That occurred to me as well, but since they were the apostles, they were priests, and would therefore have been allowed to self-communicate even under Canon law.
 
True, but there is a distinction between our role as laypeople and the role of the priest. For many, having the Eucharist received on the tongue emphasizes this distinction – we are being fed by the hand of Jesus (the priest as “persona Christi”), as opposed to just taking him on our own.

But, I do realize that the practice of communion on the tongue falls under “positive law” and, I would imagine, was probably not the practice of the Church from the very beginning.
 
The last supper is not only memorialized by our Holy Thursday Mass (Mass of the Lord’s Supper) but also memorialized as the institution of the sacramental priesthood. We learn from the council of Trent (yes the council of Trent which is still a valid council) (Session 22 chapter 1) that the sacramental priesthood was instituted at the Last Supper…which is why we commemorate it to this Day. If you haven’t noticed, when priests concelebrate mass they don’t receive on the tongue. So I guess one would say those first 12 priests didn’t receive on the tongue either. Doesn’t mean we shouldn’t. Up until recently the norm to receive has been on the tongue. To receive in the hand is an indult. Liturgical and sacramental practices organically develop. If you choose to receive in the hand so be it. Until the unlikely event that the indult is removed, you may continue to receive in the hand. Here are a few quotes regarding communion in the hand.
  1. John Paul II November 1980 issue of Stimme des Glabines magazine “There is an apostolic Letter granting permission for communion in the hand. But I am not in favor of this practice, nor do I recommend it”
  2. Pope Paul VI Memoriale Domini May 29, 1969 “…Commuion in the hand carries a danger of a loss of reverence for the most August Sacrament…”
  3. Father Geroge Rutler gave a sermon ( I believer on EWTN) in 1989 Good Friday St. Agnes Church stating and he quoted Mother Theresa Said, “Wherever I go in the whole world, the thing that makes me the saddest is watching people receive Communion in the hand.”
 
Communion is for the believer
You’re wrong. That’s what might be taught in your Protestant ecclesial community, but that’s not what is taught in the Catholic Church.
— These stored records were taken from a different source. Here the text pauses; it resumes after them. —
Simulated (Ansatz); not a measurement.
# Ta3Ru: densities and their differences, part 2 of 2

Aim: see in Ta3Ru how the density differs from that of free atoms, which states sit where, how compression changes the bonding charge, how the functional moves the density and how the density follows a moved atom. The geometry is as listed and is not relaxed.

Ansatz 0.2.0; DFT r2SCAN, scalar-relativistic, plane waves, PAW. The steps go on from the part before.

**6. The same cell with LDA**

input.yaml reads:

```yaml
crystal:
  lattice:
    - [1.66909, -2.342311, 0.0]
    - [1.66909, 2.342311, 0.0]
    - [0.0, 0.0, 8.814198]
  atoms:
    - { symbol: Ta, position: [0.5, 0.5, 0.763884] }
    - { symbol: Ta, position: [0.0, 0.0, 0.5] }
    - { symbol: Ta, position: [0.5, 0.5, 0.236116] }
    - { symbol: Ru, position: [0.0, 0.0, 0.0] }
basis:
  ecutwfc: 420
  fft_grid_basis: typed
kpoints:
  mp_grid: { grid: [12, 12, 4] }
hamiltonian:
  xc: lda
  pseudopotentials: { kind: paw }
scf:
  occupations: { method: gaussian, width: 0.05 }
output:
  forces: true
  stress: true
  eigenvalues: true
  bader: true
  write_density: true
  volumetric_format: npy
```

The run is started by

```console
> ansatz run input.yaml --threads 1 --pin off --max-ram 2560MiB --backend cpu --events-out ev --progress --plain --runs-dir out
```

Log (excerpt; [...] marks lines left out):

Holy Communion in the Catholic Church is not open to Protestants. Your insistence that it is, shows just how ignorant you are about the Catholic Christian faith and just how unprepared you currently are to receive Holy Communion in the Catholic Church.

Of course you’re welcomed to join the Church through RCIA, but until then Holy Communion is off limits to you. You’ll have to make due with a simulation. Finis.